Question

Consider the following list of reagents :
Acidified ${K_2}C{r_2}{O_7}$, alkaline $KMn{O_4}$, $CuS{O_4}$, ${H_2}{O_2}$, $C{l_2}$, ${O_3}$, $FeC{l_3}$ and $N{a_2}{S_2}{O_3}$. The total number of reagents that can oxidise aqueous iodide to iodine is :
a.) 7
b.) 6
c.) 5
d.) 4

Answer 1

Hint: The reagents that can donate electrons are the oxidised ones and the reagents that can accept electrons are the reduced ones. These reagents that can accept electrons and thereby help the others to get oxidised are called oxidising reagents. These have a tendency to accept electrons.
So, those reagents that can accept the electrons from above will be known as oxidising ones. These normally have free orbitals to accept electrons.

Complete step by step answer:
First, let's understand what is oxidation and what is required for a species to get oxidised.
The oxidation is the addition of oxygen or removal of hydrogen atoms. In terms of electrons, one can say it is the donation of electrons. When any species donates the electrons, it get oxidised while the other one that accepts these electrons gets reduced.
So, for a species to get oxidised; there must be presence of another species that can easily accept electrons and get reduced.
So, from the above reagents; we will see the reagents that have the ability to accept the electrons. They will be able to oxidise iodide to iodine. Now, let us see the reagents one by one.
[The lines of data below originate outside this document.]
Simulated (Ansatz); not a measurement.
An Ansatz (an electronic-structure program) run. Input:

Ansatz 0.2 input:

The first reagent given is Acidified ${K_2}C{r_2}{O_7}$. In this, the Cr is in +6 oxidation state. Thus, it can easily accept the electrons donated by aqueous iodide and thus will oxidise the iodide to iodine. The reaction is written as -
${K_2}C{r_2}{O_7} + {H_2}S{O_4} + 6KI \to 4{K_2}S{O_4} + Cr{(S{O_4})_3} + 3{I_2} + 7{H_2}O$

The second reagent given is alkaline $KMn{O_4}$. This is a very strong oxidising agent. The Mn is in +7 oxidation state. It will oxidise the aqueous iodide. The reaction is-
$2KMn{O_4} + KI + {H_2}O \to KI{O_3} + 2Mn{O_2} + 2KOH$

The third reagent is $CuS{O_4}$. The copper sulphate is also a good oxidising agent and can easily oxidise the aqueous iodide to iodine. So, this is also correct. The reaction is-
$2KMn{O_4} + KI + {H_2}O \to KI{O_3} + 2Mn{O_2} + 2KOH$

The fourth reagent is ${H_2}{O_2}$. This is also a good oxidising agent and can easily oxidise the aqueous iodide to iodine. So, this is also correct. The reaction is-
$2KI + {H_2}{O_2} \to 2KOH + {I_2}$

The fifth reagent given is $C{l_2}$. This is a very strong oxidising agent. It will oxidise the aqueous iodide. The reaction is-
$2KI + C{l_2} \to 2KCl + {I_2}$

The next reagent is ${O_3}$. The ozone can oxidise aqueous iodide to iodine. The reaction is-
$2KI + {O_3} + {H_2}O \to 2KOH + {I_2} + {O_2}$

The other reagent given is $FeC{l_3}$. The ferric chloride is also a strong oxidising agent. It will oxidise the aqueous iodide. The reaction is-
$2FeC{l_3} + 2KI \to 2FeC{l_2} + {I_2} + 2KCl$

The last reagent given is $N{a_2}{S_2}{O_3}$. This can not oxidise aqueous iodide to iodine.
So, the total reagents that can oxide iodide to iodine are seven.
So, the correct answer is “Option A”.

Note: It must be noted that some reagents have oxidation state in +n state where n is 1, 2, 3 etc. So, these have vacant orbitals where they can accept electrons. These can easily accept electrons to become neutral. So, they are very good reducing agents.